Council discusses the budget.

Roanoke Rapids City Council today voted to go with a 4-cent tax increase for the upcoming fiscal year.

The action came following a budget work session in which City Manager Kelly Traynham said she had made additional cuts to bring the proposed financial plan down to $20,254,342. Until this morning’s work session, a $21,113,732 operating budget had been on the table.

This most likely means the city will have to take less than $800,000 from the undesignated fund balance to reach the $20,254,342 operating budget for the 2026-27 fiscal year, Traynham said. A $1,601,054 infusion from the fund balance had originally been proposed.

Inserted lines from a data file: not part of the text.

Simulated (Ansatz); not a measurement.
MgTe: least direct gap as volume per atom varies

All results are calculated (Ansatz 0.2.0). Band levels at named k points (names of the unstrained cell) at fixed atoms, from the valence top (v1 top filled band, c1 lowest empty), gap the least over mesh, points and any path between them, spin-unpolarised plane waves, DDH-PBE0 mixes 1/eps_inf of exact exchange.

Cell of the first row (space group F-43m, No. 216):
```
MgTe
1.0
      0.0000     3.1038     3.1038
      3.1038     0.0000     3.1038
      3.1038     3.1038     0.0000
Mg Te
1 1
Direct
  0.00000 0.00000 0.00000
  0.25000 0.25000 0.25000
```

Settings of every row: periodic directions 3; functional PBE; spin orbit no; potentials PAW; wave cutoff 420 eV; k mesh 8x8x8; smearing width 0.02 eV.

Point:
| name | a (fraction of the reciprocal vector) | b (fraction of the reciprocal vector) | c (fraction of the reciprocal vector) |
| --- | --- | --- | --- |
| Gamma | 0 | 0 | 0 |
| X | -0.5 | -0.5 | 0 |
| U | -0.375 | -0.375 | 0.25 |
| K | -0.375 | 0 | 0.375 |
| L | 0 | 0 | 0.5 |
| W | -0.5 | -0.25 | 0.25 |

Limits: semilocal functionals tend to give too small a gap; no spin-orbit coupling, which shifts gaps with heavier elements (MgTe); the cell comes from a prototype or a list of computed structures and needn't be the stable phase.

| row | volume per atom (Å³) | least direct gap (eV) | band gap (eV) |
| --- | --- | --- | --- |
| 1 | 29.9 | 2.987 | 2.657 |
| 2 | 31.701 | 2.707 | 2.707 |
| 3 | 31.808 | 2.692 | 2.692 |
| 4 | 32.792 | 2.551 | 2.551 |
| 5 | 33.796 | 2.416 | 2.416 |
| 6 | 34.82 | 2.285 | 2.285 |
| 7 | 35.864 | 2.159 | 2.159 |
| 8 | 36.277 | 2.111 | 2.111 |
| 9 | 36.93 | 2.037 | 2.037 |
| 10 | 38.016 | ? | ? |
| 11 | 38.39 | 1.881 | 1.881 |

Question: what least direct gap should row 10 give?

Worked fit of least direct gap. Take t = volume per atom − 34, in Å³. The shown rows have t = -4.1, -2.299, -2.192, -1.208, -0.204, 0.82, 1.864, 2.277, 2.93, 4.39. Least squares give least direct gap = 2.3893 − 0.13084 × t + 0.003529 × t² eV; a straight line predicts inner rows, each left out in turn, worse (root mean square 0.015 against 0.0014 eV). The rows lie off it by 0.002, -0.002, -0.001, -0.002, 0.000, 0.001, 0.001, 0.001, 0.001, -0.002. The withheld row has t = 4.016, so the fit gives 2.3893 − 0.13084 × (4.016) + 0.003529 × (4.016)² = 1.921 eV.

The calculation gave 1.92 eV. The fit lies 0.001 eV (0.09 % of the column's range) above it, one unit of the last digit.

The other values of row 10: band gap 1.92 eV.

Councilman Warren Keith Bell made the motion to go with the 4-cent tax increase and Sandra Bryant cast the second. The proposal was unanimously approved. If the budget is approved, the tax rate will go from 64.1 cents per $100 of assessed value to 68.1 cents.

Traynham said whittling the original projection down was a matter of reducing some of the city’s personnel expenses while still leaving room for a 3 percent cost-of-living adjustment for employees. “Then our police department pay ranges were adjusted to be more competitive with the market.”

There will be no jobs lost or services cut, she said. There are already 16 positions that have been unfunded over the last 10 years. If the budget is approved there will three additional positions frozen for the upcoming fiscal, bringing the total to 19. “We’ve been freezing positions at every opportunity — not because we need them frozen, but because we’ve been trying to stay sustainable.”

Asked how tough this budget process has been, the city manager said, “If you look at it from a purely mathematical standpoint, sitting behind and looking at spreadsheets, the math doesn’t lie. There’s certain things we have to pay. We have to budget for obligations that we are committed to. The budget does not have anything flexible in there.”

Looking at what the budget proposal means to the community and addressing the needs that have been expressed, Traynham said, “This budget does not meet that. It's discouraging. For me, I could make two choices. I could either give up or I can say challenge accepted and try to get this right and try to lead us into a sustainable future. We don’t know what other factors we’re going to be up against year to year most of the time.”

She said, however, “We are a public service agency and we rely on human beings to provide a service.”

Parks and Recreation Director Kelly Daughtry spoke during the work session about the implications the proposed budget has on her department. “If my budget’s cut any more then I will have to close a facility. I don’t have any other options. I took the past 10 years of funding from what I’ve received from city funds and with inflation that should have gone up 2.6 percent each year. It has gone down about 20 percent overall. Being here 10 years ago and being here now, with inflation it’s like a 41 percent decrease for us.”

Daughtry said she didn’t “really have a whole lot to offer because my only offerings would be to close a facility which you would still have to maintain and not have the service for the citizens. We’re going to do the best we can with this budget.”

What has helped the department is donations, she told the council, “None of this includes any of the hundreds of thousands of dollars that I have requested for the deferred maintenance we have had over the past 10 years. A lot of it is generated from fundraising from local businesses. Our local businesses have been very generous and we are most grateful. When you see signs on our facilities please recognize them for that.”

A recent example is work on a new concession stand deck at Doyle Field that in the next month or so will make it ADA compliant. “That was spearheaded by different organizations that use Doyle Field. The city’s contribution is going to total about $500 and we’re going to get a brand new deck. There’s no way we could do nearly the things that we do without our community.”